New apartment and condo towers and buildings have seemingly sprung up on every street corner in Boston over the past decade.

But after slowing dramatically during the last half of 2022, new residential construction has all but ground to a halt in the first few months of the year.

Just a couple hundred building permits, mainly for two- or three-family homes or small rental buildings, were issued in the Hub through mid-March, according to a review of city records by Contrarian Boston.

gray and brown crane on top of building
Photo by Bernard Hermant on Unsplash

That’s compared to more than 1,000 during the same period last year in early 2022. We didn’t include public housing - such as the extensive renovations of a couple hundred units at the Mildred C. Hailey Apartments in Jamaica Plain - as we were looking to gauge the health of the private sector.

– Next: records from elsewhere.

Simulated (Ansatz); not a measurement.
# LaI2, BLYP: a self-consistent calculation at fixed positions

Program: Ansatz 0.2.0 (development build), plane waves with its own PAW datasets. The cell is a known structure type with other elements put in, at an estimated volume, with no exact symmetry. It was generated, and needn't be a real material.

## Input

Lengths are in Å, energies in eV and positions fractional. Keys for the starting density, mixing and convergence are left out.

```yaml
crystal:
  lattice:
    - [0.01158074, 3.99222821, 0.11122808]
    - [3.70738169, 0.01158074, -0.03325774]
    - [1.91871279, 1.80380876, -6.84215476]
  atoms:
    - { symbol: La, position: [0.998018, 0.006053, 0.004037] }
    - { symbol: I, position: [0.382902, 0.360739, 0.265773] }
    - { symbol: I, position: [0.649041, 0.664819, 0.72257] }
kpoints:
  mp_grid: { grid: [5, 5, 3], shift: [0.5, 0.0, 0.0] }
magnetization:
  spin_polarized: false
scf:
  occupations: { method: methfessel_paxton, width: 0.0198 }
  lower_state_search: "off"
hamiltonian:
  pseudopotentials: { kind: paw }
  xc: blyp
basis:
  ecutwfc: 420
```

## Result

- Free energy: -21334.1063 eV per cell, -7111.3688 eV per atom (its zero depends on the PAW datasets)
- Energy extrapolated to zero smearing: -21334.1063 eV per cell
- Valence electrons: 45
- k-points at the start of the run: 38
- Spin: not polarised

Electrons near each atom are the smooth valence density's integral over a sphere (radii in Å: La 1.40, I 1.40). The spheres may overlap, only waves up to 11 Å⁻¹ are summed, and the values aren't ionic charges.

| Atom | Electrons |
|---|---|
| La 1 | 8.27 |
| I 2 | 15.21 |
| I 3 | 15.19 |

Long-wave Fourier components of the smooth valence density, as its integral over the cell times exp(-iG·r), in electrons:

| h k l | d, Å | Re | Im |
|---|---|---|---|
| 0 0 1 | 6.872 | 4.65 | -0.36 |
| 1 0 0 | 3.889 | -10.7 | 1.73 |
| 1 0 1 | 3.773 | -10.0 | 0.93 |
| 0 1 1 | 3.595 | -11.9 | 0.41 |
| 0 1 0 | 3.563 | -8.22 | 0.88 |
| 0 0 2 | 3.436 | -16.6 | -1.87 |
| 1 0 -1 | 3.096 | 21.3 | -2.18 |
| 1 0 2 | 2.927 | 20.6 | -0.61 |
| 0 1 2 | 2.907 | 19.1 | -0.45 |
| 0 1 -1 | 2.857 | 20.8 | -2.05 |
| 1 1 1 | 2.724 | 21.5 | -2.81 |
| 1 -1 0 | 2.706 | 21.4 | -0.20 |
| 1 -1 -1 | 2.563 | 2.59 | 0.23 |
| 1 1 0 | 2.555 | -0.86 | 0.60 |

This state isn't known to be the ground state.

The drop in construction comes as rents and prices in Boston remain at sky high levels, with even the new construction of recent years unable to move the needle yet after decades of stagnation.

Meanwhile, surging interest rates, high inflation and economic uncertainty has left many developers and contractors on the sidelines, unable to land financing for new projects or unwilling take the risk.

The Wu administration’s push to require developers to include a significantly higher number of money-losing subsidized units in each new condo or rental building, as well as its campaign to bring back rent control, has clearly unnerved some real estate players as well.

“Developers are scared to death of those policies,” said one observer who works closely with the sector.

A city spokesperson did not respond to CB’s request for comment by our deadline.